Zen and the Art of Motorcycle Maintenance

In 1974, Robert M. Pirsig published Zen and the Art of Motorcycle Maintenance, an extraordinary book about an extraordinary journey. The bit about touring around the U.S.A. on a motorcyle is good too.

This novel captivated me in my early 20s. The mystical philosophy of ‘goodness’ Pirsig explores fascinates me. It’s not a perfect book, though. And over the years I discovered numerous faults. For example, Pirsig idealises — romanticises — motorcylce travel.

You see things vacationing on a motorcycle in a way that is completely different from any other. In a car you’re always in a compartment, and because you’re used to it you don’t realize that through that car window everything you see is just more TV. You’re a passive observer and it is all moving by you boringly in a frame.

On a cycle the frame is gone. You’re completely in contact with it all. You’re in the scene, not just watching it anymore, and the sense of presence is overwhelming. That concrete whizzing by five inches below your foot is the real thing, the same stuff you walk on, it’s right there, so blurred you can’t focus on it, yet you can put your foot down and touch it anytime, and the whole thing, the whole experience, is never removed from immediate consciousness.



Well, to be completely in contact with it all, try a bicycle…or walking. But that’s not the point I really want to make.

Being in a scene is different from being present in a scene, something Pirsig himself should have recognised just eight pages later when, caught up in all his philosophical ponderings, he misses an exit on the highway he’s travelling.

All of a sudden John passes me, his palm down, signaling a stop. We slow down and look for a place to pull off on the gravelly shoulder. The edge of the concrete is sharp and the gravel is loose and I’m not a bit fond of this maneuver.
 
Chris asks, “What are we stopping for?”
 
“I think we missed our turn back there,” John says.
 
I look back and see nothing. “I didn’t see any sign,” I say.
 
John shakes his head. “Big as a barn door.”
 
“Really?”
 
He and Sylvia both nod.
 
[…]
 
And now tagging along behind them I think, Why should I do a thing like that? I hardly noticed the freeway. And just now I forgot to tell them about the storm. Things are getting a little unsettling.



With these two passages in my mind, I wrote the following travelogue entry while holed up for the night in a cheap Death Valley motel.

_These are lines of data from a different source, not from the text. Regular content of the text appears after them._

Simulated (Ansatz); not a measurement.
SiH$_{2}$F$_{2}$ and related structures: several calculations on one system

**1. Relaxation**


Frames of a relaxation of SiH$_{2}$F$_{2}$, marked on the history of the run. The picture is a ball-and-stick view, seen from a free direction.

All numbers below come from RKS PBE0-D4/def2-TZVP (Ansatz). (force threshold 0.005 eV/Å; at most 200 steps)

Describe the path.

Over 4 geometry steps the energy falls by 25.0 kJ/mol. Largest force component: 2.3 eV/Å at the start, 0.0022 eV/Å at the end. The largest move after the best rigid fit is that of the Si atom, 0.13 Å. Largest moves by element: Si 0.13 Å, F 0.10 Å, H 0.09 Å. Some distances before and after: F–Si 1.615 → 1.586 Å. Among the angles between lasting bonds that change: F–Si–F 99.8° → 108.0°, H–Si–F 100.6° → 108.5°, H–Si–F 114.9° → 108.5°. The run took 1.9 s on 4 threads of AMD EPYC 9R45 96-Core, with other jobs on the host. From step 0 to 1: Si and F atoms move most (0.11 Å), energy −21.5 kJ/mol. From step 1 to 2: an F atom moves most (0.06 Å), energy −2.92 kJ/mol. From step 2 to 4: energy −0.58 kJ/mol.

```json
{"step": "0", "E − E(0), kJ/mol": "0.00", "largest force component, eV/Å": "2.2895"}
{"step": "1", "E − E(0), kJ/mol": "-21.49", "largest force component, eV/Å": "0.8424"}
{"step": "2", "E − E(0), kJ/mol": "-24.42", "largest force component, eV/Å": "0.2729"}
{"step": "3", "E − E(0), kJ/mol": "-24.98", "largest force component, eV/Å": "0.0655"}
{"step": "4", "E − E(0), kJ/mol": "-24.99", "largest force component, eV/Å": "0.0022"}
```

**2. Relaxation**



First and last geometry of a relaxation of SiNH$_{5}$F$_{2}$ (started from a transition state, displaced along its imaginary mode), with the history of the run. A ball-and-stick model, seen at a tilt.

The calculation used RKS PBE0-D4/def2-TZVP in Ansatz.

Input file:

03:13 Stove Pipe Wells; Death Valley, California — USA :: 14 JAN 97

The world reels by, unfurling at 90 miles an hour. At this speed, travel gains the sense of dance even on a relatively straight, flat interstate such as this section of I-395. I am aware of the countryside, the gentle undulations of the valley floor contrasting the angular gyrations of slowly eroding hillsides; I am aware of the thinning stands of Joshua Tree and can pick out a few individual shapes for their magnificence or their decrepitude; I notice the snowline band so evenly frosting the hill tops, that I am climbing toward the line, that I am now above it and that the snow along the roadside proceeds from spare dollops to a thin crust with mesquite poking through.

If I slowed down–if I left the interstate and slowed down–if I were off the interstate riding a motorcycle, or better yet a bicycle–if I were walking along some nearly forgotten footpath, the world would appear different. Some have written the difference is qualitative, that we see the world from an inherently better perspective when we slow down, when we stop to smell the roses, when we choose a more interactive mode of transportation. I have been one of those writers. But it occurs to me now that I am painting the broad strokes of the desert in my mind, like the underlying wash that begins a watercolor landscape.

I have hiked through the high desert and driven through it on interstates, state roads, back roads and dirt tracks. I have flown over it dozens of times. At 36,000 feet you see patterns that are impossible to imagine from the ground, no matter the rate of speed. Seated by the window on one such flight, the desert sliding below, I recalled from a hiking trip the sparsely vegetated, rock-strewn sand stretching mile upon mile between ragged stone walls. The merest trickle of water ate the earth. I then understood how the drainage sparse desert rainfall could carve such a fantastic geometry from rock.

Northbound on I-395 I am overtaken by an F-15 airforce jet. Passing on the right just one hundred feet overhead, it hugs the valley floor, banks dramatically once and disappears over the next rise. I am crawling northbound on I-395, nearly stopped at 90 miles an hour. I look again at the pointilistic patches of snow, at the pipe-cleaner arms of the Joshua Trees. It is so much easier to appreciate the fine details of the desert when one takes their time.

The speedometer shows numbers all the way up to 120mph, which sets me to wondering if a Plymouth Neon with a four cylinder engine can really go that fast.
 
 
It can.

And what is good Phaedrus,
And what is not good —
Need we ask anyone to tell us these things?